But it brought together Jackson and Braund, the men who had scripted success in the first innings. Wicketkeeper Dick Lilley, Lockwood and Rhodes were all able men with the bat. And supposedly, and here we have to quote the rather suspect chronicle of Cardus, whispers went around saying that Tate had hit a fifty sometime in his career. He indeed had. Six of them, with a highest of 84. But, none had come against an attack of this quality on a wicket this atrocious.

Runs came in ones and an occasional two. Every ball was accompanied by thousands of cracked knuckles, bitten nails and hopes and trepidations. And then Jackson reached out to drive Saunders and the ball held up. The stroke was made and mistimed. The shot went up. At mid-off Gregory held the catch. The sixth wicket down for 107. A man in the stands was furiously gnawing the handle of his umbrella as Lilley walked to the middle.

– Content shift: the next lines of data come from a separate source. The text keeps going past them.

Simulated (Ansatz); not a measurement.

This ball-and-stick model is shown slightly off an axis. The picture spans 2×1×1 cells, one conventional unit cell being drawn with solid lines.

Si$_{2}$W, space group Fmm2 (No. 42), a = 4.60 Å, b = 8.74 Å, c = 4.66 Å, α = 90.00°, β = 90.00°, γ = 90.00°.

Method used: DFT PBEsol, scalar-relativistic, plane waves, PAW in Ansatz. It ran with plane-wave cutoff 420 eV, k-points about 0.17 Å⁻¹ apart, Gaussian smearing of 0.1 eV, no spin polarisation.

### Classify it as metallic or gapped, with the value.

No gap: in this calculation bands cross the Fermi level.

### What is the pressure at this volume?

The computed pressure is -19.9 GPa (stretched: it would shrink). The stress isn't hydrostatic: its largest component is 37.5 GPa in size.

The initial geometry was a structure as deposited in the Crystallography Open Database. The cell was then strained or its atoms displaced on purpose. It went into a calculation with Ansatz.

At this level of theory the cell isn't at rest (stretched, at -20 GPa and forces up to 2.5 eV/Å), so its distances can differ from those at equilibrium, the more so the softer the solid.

Two runs later Braund jumped out to Trumble. He missed and James Kelly had the bails off in a flash.
Now it started raining, but not hard enough to force the players away. Lockwood joined Lilley, given an ovation because of his bowling feats fresh in memory. At the other end of the city, office goers received the afternoon edition of the papers proclaiming ‘England 92 for three’. ‘Not worth making the trip all the way to the Old Trafford’, they agreed. ‘Hope they make the runs before it comes pouring down,’ someone else suggested. Those good old days without the curse of communication.

Lockwood looked overcome with tension, emotion, the enormity of the situation. Trumble, the wily veteran, flighted one up and the Nottinghamshire bowler played inside the line. His leg stump was hit. It was 109 for eight.

Lillee and Rhodes, capable batsmen both, took the score along to 116. Eight runs were needed. Lillee was throwing his bat, and Rhodes looked poised and cool, with nerves that almost reflected the glint of steel. And now Lilley struck Trumble, high and hard, into the deep square, a part of the ground where no fielder could be sighted. The crowd roared. The required runs were about to be halved. A great hit under pressure.

And then from the corner of the eyes following the ball, one made out the frenetic form of Clem Hill, running full tilt from the distant post he had been asked to patrol, covering ground like a greyhound. Was it possible to save the boundary?

Hill saved it in the most emphatic possible way, clutching at the ball before it had bounced, the momentum carrying him across another half length of the ground after he had made the catch. Again we return to Cardus and his storehouse of tales on the borderline of history and mythology, delving into his enormous abundance of apocrypha. There supposedly was a parson in the crowd — one of the favourite professions that popped up everywhere in his chronicles. And the reaction of this man of cloth was: “A sinful catch.”
Tate’s last moments of torture

Now Tate was in. A man who earned his keep as a professional with the ball, set to be remembered in history for whatever he now achieved with the bat. And if he failed, his fielding would tag along as an eternal reminder of his crimes.

The batsmen had crossed and Rhodes played out the remainder of Trumble’s over. It is highly debatable whether Hirst or Rhodes had really said, “Let’s get it in singles” during their last wicket partnership in the Oval Test that followed. But, Rhodes could have done with a scampered one now. Because, down came pelting rain and the players had to go off the ground. And along with them followed the uneasy feeling that if the rain stopped it would be Tate to take strike and try to win it for England.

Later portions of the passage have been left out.